Sunday, April 30, 2006

United 93



Saturday night, I saw United 93.

It was not a typical night at the movies.


I can’t remember the last time I was at a movie when the audience applauded at the end. That happened when United 93 was over.

I’m not sure what the people were applauding. The film-making? The acting?

Perhaps they weren’t applauding the movie at all. Maybe they were honoring the people who boarded United Airlines Flight 93 on September 11, 2001, and died fighting the terrorists.

Of course, there are no plot twists or surprises in this film. How could there be? We all know the story. The ending is never in question.

Thankfully, the film doesn’t fall into that typical Hollywood trap of turning a historical event into a sappy tale, creating lovers and heroes and demons for dramatic appeal. Instead, United 93 seems like a documentary, following the story of the fourth hijacked aircraft in real time.

More important than its realistic time frame is the way it follows the people on the plane and on the ground. A number of reviews have stated how fair the film is in that it doesn’t canonize or demonize anyone.

That’s true to a certain extent. Due to the film’s documentary style, there is an impression of impartiality. I think that’s a false impression.

Some may consider it detached and nonjudgmental. I don’t.


United 93’s writer and director Paul Greengrass’ story-telling isn’t grounded in the safety of emotional remoteness. I think he doesn’t tell his audience who to identify as the good guys or the bad guys for the simple reason that it’s completely unnecessary.
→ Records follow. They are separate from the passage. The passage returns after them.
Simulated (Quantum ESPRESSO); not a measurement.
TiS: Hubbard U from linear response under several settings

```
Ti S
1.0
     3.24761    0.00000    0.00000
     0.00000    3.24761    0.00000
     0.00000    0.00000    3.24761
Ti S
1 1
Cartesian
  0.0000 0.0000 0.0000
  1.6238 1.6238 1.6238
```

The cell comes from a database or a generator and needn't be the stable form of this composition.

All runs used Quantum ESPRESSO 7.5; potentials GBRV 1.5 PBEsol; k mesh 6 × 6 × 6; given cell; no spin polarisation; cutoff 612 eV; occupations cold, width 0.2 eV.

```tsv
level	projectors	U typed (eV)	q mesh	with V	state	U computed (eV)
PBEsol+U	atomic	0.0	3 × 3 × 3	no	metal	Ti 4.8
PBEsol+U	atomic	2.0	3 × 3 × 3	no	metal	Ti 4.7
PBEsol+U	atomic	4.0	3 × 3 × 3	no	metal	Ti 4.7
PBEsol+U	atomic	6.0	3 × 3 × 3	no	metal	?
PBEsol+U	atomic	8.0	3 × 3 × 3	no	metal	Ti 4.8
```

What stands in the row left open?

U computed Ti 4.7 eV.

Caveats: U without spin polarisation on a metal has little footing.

It’s clear who the heroes and the villains are. It's also frightening to acknowledge that although the horrible events of 9/11 reside in history, the threat posed by radical Islam is as present today as it was on that September morning in 2001.

I found the opening scenes to be very powerful. I could really relate to the people going about their routines like we all do, the mundane nature of “just another day.” That made it especially painful to watch, knowing that for the people on Flight 93 it would be their last day. That's another scary acknowledgment -- how incredibly fragile life is. No guarantees.

The actors playing the terrorists did a masterful job of relaying both their anxiety and fear while at the same time showing their unwavering devotion to their mission and their beliefs. The terrorists were portrayed as human, but not sympathetic figures.


They fully embraced the teachings of militant Islam. They wanted to attack America. They wanted to terrify and to kill.

When the terrorists took over the plane, I had to avert my eyes during the scenes of the brutal murders of passengers and crew members. I couldn’t look – too violent, too much blood.

For me, the most wrenching scenes were the several snippets, five or ten second segments, of passengers calling their loved ones. Again and again, passenger after passenger was shown saying that final “I love you.” Not a long dramatic speech, just a simple “I love you.”


Those most beautiful words, "I love you," were absolutely heartbreaking.

Toward the end, Greengrass did something that really highlighted the senselessness and incomprehensibility of the 9/11 attacks. He juxtaposed the passengers’ prayers, tearful recitations of the “Our Father,” with images of the terrorists mumbling their own prayers.


Here they were, the victims and the murderers, on a doomed plane, all talking to God. That is so hard to reconcile. Was God listening?

When the passengers and crew stormed the cockpit and tried to seize control of the plane, it was at once horrifying and inspiring. They knew about the attacks on the World Trade Center and the Pentagon. They knew that they were aboard a suicide mission, so they fought.


I don’t think there’s any question that they were fighting to save themselves and to see their families again; but they also knew that they were battling an enemy intent on killing more Americans.

So, they banded together and chose to fight back. They chose to fight for their lives. These brave people did not surrender. They would not passively accept defeat.

In the film's final moments, amid the chaos of the struggle for the plane, the camera shifts out the window, to the field below, the green grass getting closer and closer. At the point of impact, there is silence – no thunderous crash or flames, just silence and a black screen.

Then, I could hear the sniffling of many in the theater, crying like me.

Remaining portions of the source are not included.